The title of your latest work, Onironauta [Oneironaut], comes from the Greek oneiros (dream) and nautes (seafarer), referring us to the world of dreams and the invisible. How do you reconcile an ethereal universe with a language so firmly based on form and precision?

Oneironaut is someone who has lucid dreams, and who in a way is able to control them. When we dream, we create everything that exists within that dream. It is a lonely process, but on the other hand, it is a place without rules where we can let imagination run wild. Staging plays is not unlike being an oneironaut. We direct what we want to happen from inside out. There are those who collaborate with us and bring matters with them, there’s chance and plenty of things we do not control, but it all starts from here (from this place that I don’t know where it is and that I call “me”).

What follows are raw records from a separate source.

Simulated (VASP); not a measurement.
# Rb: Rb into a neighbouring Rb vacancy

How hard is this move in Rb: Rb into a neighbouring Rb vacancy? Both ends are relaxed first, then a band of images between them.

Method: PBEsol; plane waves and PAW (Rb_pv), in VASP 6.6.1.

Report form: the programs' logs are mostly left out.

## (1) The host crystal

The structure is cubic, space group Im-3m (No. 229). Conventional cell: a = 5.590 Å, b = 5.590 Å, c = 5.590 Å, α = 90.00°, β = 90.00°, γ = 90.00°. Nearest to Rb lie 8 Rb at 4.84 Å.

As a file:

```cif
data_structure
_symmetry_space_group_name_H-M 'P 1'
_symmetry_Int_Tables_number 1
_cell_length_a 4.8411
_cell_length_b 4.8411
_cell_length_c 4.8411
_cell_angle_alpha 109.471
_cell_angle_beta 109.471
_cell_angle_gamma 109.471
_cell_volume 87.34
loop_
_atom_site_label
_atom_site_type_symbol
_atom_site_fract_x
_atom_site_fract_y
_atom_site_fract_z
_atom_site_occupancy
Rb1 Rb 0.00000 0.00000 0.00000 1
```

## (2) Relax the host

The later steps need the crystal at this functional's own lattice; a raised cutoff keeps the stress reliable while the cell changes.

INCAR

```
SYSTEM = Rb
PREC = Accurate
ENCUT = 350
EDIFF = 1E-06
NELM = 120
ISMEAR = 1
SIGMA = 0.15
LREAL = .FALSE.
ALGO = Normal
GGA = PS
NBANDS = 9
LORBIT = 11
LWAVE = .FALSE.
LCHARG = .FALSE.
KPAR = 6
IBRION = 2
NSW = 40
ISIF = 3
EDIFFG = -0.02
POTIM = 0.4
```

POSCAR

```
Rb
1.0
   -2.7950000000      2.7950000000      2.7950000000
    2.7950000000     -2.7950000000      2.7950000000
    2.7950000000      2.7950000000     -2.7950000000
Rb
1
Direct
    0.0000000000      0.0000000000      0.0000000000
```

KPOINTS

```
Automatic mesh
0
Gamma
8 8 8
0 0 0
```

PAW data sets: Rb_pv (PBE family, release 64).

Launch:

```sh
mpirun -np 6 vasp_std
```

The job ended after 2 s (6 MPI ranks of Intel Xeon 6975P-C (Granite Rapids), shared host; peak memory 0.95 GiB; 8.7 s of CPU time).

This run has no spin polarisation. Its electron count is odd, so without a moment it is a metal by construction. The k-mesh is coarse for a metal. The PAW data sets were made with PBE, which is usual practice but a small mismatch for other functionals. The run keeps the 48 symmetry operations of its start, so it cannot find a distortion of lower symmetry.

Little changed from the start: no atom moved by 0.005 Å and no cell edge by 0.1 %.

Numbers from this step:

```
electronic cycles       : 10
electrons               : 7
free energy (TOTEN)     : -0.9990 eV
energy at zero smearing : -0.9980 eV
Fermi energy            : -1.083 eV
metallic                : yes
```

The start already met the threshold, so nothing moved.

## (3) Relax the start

In the credits, the name Tânia Carvalho appears countless times, in such distinct fields as choreography, music, costumes and production. What is it like to cross disciplines, which is also a feature of your work?

I like to understand how things emerge through me in various fields. I learn a lot from each one. Not only with regard to the field in which I find myself working at the moment, but also from one to another. I feel more comfortable knowing I can create no matter the field and acquiring tools according to what the ideas require from me. Like a spider weaving a web of doings.

What is the working process of a choreographer fascinated by geometric design and with a mathematical, schematic thinking like?

Schemes provide me with a kind of liberation feeling. As if through them I was able to sense the infinite. Working processes are different in every piece. There is no right process I always follow. It feels like every piece calls for what to do and how to do it.

You have been working for 20 years. How has your work evolved—including language, addressed topics and working processes? How have you been building this mysterious, puzzling universe that characterises you?

When I look back at the work I’ve accomplished, I feel joy. As I see it, the outcome is very positive. I feel like it wasn’t me creating the pieces, but rather them making me. I don’t feel like I’m responsible for that evolution, but rather that they are through me (and the other participants). I feel calm, but also very curious to know how the next chapters, which are always lurking, unfold.


Interview conducted on October 18, 2019, by Leonor Tudela, in charge of contents and promotion at TMP’s communication office.